The Hazel Wood by Melissa Albert
Rating – 4.5 out of 5
In The Hazel Wood by Melissa Albert, Alice Proserpine led a nomadic life with her mother throughout her childhood. Her mother always moved her around to keep her safe from her grandmother and the fanatic readers of her grandmother’s fairytales. As Alice’s mother goes missing and she looks deeper into their past she finds that her past is more than a story but that she is the story.

Favorite Quote
“She talked like a woman who knew more books than people.” ― Melissa Albert, The Hazel Wood
Why I liked The Hazel Wood by Melissa Albert
I heard mixed reviews about this book before reading it and even when I started I had my doubts about where this book was ultimately leading. The Hazel Wood, from the beginning, is macabre and plays into the dark fairy tale tropes of the likes of the Brother’s Grimm. Fans of fairy tale brutality will love this as it follows in the tradition of fairy tales of yore, not disney-fied tales with happy endings and beautiful princesses. I especially enjoyed how there were breaks in the main action to tell a fairy tale in whole which, while natural, broke the story up and gave a deeper view into the world of The Hazel Wood.
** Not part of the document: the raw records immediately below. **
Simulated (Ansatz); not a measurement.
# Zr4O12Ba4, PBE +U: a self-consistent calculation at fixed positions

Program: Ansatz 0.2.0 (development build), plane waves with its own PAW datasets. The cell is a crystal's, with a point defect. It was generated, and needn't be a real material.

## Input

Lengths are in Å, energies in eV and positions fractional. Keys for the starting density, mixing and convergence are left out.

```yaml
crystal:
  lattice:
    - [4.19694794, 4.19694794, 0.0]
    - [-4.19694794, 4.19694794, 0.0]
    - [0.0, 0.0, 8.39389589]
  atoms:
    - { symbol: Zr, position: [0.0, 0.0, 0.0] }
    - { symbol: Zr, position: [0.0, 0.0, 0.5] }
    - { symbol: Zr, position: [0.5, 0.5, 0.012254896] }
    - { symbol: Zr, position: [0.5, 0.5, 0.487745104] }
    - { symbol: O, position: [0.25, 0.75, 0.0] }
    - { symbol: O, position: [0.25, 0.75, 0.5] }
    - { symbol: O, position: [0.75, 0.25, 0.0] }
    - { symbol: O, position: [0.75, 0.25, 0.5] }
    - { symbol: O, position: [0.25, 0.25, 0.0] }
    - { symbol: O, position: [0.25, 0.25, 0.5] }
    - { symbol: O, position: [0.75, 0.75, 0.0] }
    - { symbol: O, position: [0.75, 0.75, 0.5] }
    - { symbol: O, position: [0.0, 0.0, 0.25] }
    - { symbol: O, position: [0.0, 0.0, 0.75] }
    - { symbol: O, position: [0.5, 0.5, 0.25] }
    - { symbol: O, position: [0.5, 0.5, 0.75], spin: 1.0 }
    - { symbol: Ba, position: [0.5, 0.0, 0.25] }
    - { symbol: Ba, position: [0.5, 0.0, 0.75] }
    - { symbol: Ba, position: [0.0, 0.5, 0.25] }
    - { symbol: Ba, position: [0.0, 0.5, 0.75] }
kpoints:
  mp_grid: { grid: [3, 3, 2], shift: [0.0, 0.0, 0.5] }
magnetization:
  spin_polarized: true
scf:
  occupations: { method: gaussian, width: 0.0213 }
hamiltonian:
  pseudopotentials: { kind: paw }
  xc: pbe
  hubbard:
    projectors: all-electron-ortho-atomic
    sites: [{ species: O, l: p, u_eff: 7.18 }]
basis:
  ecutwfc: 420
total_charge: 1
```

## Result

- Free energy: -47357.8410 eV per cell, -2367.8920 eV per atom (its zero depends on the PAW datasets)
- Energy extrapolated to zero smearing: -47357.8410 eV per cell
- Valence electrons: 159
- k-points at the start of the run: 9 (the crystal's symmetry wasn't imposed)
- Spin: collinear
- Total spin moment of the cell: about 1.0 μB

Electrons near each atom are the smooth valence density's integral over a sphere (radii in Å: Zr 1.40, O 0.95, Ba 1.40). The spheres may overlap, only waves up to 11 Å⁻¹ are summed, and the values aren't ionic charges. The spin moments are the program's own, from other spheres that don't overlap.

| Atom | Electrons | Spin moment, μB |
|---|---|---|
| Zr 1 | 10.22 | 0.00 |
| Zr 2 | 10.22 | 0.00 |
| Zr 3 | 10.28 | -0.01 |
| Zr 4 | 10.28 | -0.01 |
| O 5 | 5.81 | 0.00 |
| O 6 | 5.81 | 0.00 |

As a sequential story, I found it a gripping and simple plot. In the end, there has been many a mystery solved and characters have grown but it is not a complex plot. The Hazel Wood more than makes up for the lack of complexity in world-building. I am not sure that is the correct term in this case, given that there is not a world so much as a world of stories, but it is the best approximation I have. The fairy tales literally take on a life of their own which is memorable as it is haunting. The Hazel Wood took me to places that I did not expect and had me on the edge of my seat the whole time.